The line I took was dangerous for one reason only: Haussler was sprinting up the middle of the road with his head down, not looking where he was going. As I moved across, ahead of Ciolek and toward Haussler, I expected him to see me coming and also start to edge toward the left-hand side of the road.
Instead, he went straight on, his eyes fixed not on the road ahead of him but on the tarmac under his wheels. With 100 meters to go, when I kicked down with my left leg and my front wheel jagged that way, Haussler seemed to sense that a collision was inevitable, imminent, and he leaned as he braced himself. When it came, the smash
was spectacular, with my front wheel snapping under Haussler’s, my bike collapsing under me, and me falling to my side onto the asphalt like someone testing the springiness of a mattress. This bed, I’m afraid to say, was not very comfortable.
The five riders who plowed into me, including Ciolek, didn’t work too well as pillows, either.
As is always the case after a crash, shock and total bewilderment set in before the pain. I sat surveying what was left of my bike, totally flummoxed for a second. I then took a quick look at the damage: road rash on my right shoulder, right hip, and right knee. Nothing seemed to be broken except my bike. Haussler was sitting in the middle of another pile of rubble a few meters away.

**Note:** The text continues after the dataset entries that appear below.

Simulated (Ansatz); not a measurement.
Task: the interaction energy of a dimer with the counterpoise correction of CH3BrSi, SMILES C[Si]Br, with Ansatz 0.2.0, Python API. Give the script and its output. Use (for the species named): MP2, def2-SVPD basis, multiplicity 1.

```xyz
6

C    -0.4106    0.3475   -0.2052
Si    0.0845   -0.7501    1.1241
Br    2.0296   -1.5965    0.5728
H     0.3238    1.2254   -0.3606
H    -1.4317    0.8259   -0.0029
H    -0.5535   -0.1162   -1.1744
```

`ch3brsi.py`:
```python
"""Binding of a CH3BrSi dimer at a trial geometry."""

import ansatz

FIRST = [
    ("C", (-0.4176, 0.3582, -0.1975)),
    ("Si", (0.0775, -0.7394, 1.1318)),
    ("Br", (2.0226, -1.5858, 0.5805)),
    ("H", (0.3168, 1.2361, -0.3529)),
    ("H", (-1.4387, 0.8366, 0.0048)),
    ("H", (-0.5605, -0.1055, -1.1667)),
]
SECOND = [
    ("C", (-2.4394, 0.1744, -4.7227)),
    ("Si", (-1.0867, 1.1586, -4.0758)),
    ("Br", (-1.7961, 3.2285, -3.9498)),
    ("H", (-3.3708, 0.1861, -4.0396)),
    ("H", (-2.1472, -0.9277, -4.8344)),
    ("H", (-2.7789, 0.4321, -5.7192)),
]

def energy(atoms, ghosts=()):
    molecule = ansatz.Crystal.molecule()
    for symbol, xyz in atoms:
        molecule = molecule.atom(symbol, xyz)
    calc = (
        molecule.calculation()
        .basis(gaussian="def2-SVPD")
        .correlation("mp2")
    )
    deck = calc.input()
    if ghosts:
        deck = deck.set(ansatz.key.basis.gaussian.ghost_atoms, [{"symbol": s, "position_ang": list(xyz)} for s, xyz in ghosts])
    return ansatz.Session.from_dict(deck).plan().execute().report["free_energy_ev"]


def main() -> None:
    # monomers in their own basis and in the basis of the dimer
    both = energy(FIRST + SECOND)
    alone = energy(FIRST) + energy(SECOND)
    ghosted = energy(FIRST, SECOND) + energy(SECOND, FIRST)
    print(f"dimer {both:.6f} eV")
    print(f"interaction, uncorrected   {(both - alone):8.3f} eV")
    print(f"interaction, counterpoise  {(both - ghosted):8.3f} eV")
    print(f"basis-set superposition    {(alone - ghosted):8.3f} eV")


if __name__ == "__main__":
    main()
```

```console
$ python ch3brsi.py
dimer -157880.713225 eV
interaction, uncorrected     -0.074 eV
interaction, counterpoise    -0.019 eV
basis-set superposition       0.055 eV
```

I honestly can’t remember what he said, or whether he even spoke, but it was pretty obvious at the time and from his comments later that he was furious and thought I was to blame. A story went around that I’d spat at him as I lifted myself up and wiped myself down; if I did do that—and, again, I swear I don’t remember—it certainly wasn’t deliberate. I’m only mentioning it here to give the truest possible account of what actually happened. What I do definitely recall is Mark Renshaw having to ride me over the finish line on the back of his bike, like a kid on his mate’s BMX, because mine was a write-off. Maybe because that was an image that made a few people chuckle, maybe because I’d got up and on my way while Haussler was still down, but I think that Haussler and others assumed that I didn’t care whether anyone else was hurt.
It was weird with Heinrich; even before the crash and ever since I’d beaten him by millimeters to win Milan–San Remo in 2009, I’d had the feeling that he was harboring some sort of grudge. We’d
been friends, but then it just flipped, and I don’t really know why. We’d never discussed it, and in 18 months we’d barely even spoken.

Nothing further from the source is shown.